XI. LIMITATION OF LIABILITY
Excluding Advertiser’s obligations under Section X or damages that result from a breach of Section XII or intentional misconduct by the parties, in no event will either party be liable for any consequential, indirect, incidental, punitive, special or exemplary damages whatsoever, including without limitation, damages for loss of profits, business interruption, loss of information and the like, incurred by the other party arising out of this Agreement, even if such party has been advised of the possibility of such damages. Except for Advertiser’s obligations under Section X or damages that result from breach of Section XII, the aggregate liability of either party under this Agreement for any claim is limited to the amount paid by Advertiser to Resonate during the three month period immediately preceding the date the claim arose.

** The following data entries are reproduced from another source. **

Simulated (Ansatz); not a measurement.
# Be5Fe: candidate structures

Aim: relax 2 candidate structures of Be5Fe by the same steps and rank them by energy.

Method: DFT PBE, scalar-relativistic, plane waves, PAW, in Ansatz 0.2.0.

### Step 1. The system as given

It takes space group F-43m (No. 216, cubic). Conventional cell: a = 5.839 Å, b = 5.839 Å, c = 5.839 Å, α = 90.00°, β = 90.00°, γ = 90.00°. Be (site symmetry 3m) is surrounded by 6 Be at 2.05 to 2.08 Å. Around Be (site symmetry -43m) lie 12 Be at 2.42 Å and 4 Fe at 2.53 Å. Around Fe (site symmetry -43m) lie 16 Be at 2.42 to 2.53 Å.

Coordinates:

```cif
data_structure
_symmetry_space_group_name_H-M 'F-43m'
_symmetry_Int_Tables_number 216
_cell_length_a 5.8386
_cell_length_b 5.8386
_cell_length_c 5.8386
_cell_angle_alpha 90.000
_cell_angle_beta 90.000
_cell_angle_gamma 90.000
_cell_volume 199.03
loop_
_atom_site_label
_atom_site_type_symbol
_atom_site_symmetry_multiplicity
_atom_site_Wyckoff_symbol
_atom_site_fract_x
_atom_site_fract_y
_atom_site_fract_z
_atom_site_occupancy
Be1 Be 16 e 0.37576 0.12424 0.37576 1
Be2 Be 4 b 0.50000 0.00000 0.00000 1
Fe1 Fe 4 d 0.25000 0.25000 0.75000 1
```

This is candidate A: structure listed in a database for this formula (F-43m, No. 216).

XII. NON-DISCLOSURE, DATA OWNERSHIP, PRIVACY AND LAWS
a. Any marked confidential information and proprietary data provided by one party, including the Ad description, and the pricing of the Ad, set forth in the IO, shall be deemed “Confidential Information” of the disclosing party. Confidential Information shall also include information provided by one party, which under the circumstances surrounding the disclosure would be reasonably deemed confidential or proprietary. Confidential Information shall not be released by the receiving party to anyone except an employee, or agent who has a need to know same, and who is bound by confidentiality obligations. Neither party will use any portion of Confidential Information provided by the other party hereunder for any purpose other than those provided for under this Agreement.
b. For purposes of this Section, Advertiser shall be considered one party. Notwithstanding anything contained herein to the contrary, the term “Confidential Information” shall not include information which: (i) was previously known to a party; (ii) was or becomes generally available to the public through no fault of the receiving party (“Recipient”); (iii) was rightfully in Recipient’s possession free of any obligation of confidence at, or subsequent to, the time it was communicated to Recipient by the disclosing party (“Discloser”); (iv) was developed by employees or agents of Recipient independently of and without reference to any information communicated to Recipient by Discloser; or (v) was communicated by Discloser to an unaffiliated third party free of any obligation of confidence. Notwithstanding the foregoing, either party may disclose Confidential Information in response to a valid order by a court or other governmental body, as otherwise required by law or the rules of any applicable securities exchange or as necessary to establish the rights of either party under this Agreement; provided, however, that both parties will stipulate to any orders necessary to protect said information from public disclosure.
c. All personally identifiable information provided by individual web users who are informed that such information is being gathered solely on behalf of Advertiser pursuant to the Advertiser’s posted privacy policy is the property of Advertiser, is subject to the Advertiser’s posted privacy policy, and is considered Confidential Information. Any other use of such information must be set forth in the IO signed by both parties.
d. Resonate and Advertiser shall post on their respective Web sites their privacy policies and adhere to their privacy policies, which abide by the applicable laws. Failure by Resonate, on one hand, or Advertiser, on the other, to continue to post a privacy policy or nonadherence to its own privacy policy is grounds for immediate cancellation of the IO by the other parties.
e. Advertiser and Resonate will comply with at all times, all applicable federal, state and local law, ordinances, regulations and codes which are relevant to their performance of their respective obligations under this Agreement.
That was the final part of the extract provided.